Automatic Inference of Information Flow Properties
Background
A program has secure information flow if it does not leak any information about secret values like passwords or encryption keys in its output values. Non-interference is a program property which is closely related: Put simply, if all input and output variables of a given program are classified as either high (secret) or low (public), non-interference means that the values of the low outputs are not influenced by the high inputs, i.e., if the program is run multiple times with the same low inputs (but possibly different high inputs), the low outputs will always stay the same.
As part of an effort to verify the Python implementation of the SCION internet architecture, our group is currently developing a technique for automatically verifying non-interference for Python programs. As is generally the case with deductive verification, this requires that specifications have to be added to the program in the form of pre- and postconditions as well as loop invariants, stating for example that certain inputs can be assumed to be low or high. Adding these specifications can mean a significant overhead for the programmer, and it would therefore be convenient if they could be automatically inferred. Static analysis provides mathematical guarantees about the behavior of programs and therefore is a suitable instrument to infer the desired specifications.
Goals
The project consists of the following milestones:
- Develop a static analysis that infers information flow properties. This analysis will combine existing approaches with novel ideas to handle concurrent, heap-manipulating programs.
- Implement the inference in Sample, a generic static analyzer developed within our group that is based on abstract interpretation, a general theory for approximating the behavior of programs.
- Test the implementation by inferring and verifying contracts for relevant parts of the SCION code.
Useful prerequisites
The following skills would be helpful, but can also be learned during the project:
- Background in static analysis and abstract interpretation.

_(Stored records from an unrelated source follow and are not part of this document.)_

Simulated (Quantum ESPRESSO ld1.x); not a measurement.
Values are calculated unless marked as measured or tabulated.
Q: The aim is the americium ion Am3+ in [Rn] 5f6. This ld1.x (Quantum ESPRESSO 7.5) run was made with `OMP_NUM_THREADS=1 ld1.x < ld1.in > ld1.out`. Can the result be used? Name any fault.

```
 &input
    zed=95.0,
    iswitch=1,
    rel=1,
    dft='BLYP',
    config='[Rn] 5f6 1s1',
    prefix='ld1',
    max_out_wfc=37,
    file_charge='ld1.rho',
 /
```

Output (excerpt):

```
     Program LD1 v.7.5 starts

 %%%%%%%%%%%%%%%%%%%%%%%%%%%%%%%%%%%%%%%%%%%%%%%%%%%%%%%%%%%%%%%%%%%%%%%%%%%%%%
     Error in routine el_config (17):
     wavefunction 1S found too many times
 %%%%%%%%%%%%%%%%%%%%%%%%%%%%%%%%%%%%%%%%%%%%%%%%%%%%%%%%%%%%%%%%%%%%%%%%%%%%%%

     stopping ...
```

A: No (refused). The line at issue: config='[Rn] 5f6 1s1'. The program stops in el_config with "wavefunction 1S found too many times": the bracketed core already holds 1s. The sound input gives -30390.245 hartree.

- Familiarity with deductive verification techniques (e.g., Hoare logic).
- Experience with the Scala programming language.
Opportunities
The project offers the following opportunities:
- Contribute to the verification of real, security-critical code.
- Learn about state-of-the-art verification techniques for advanced program properties.
- Apply static analysis and abstract interpretation concepts in practice.
- Work with and contribute to state-of-the-art, open source verification tools.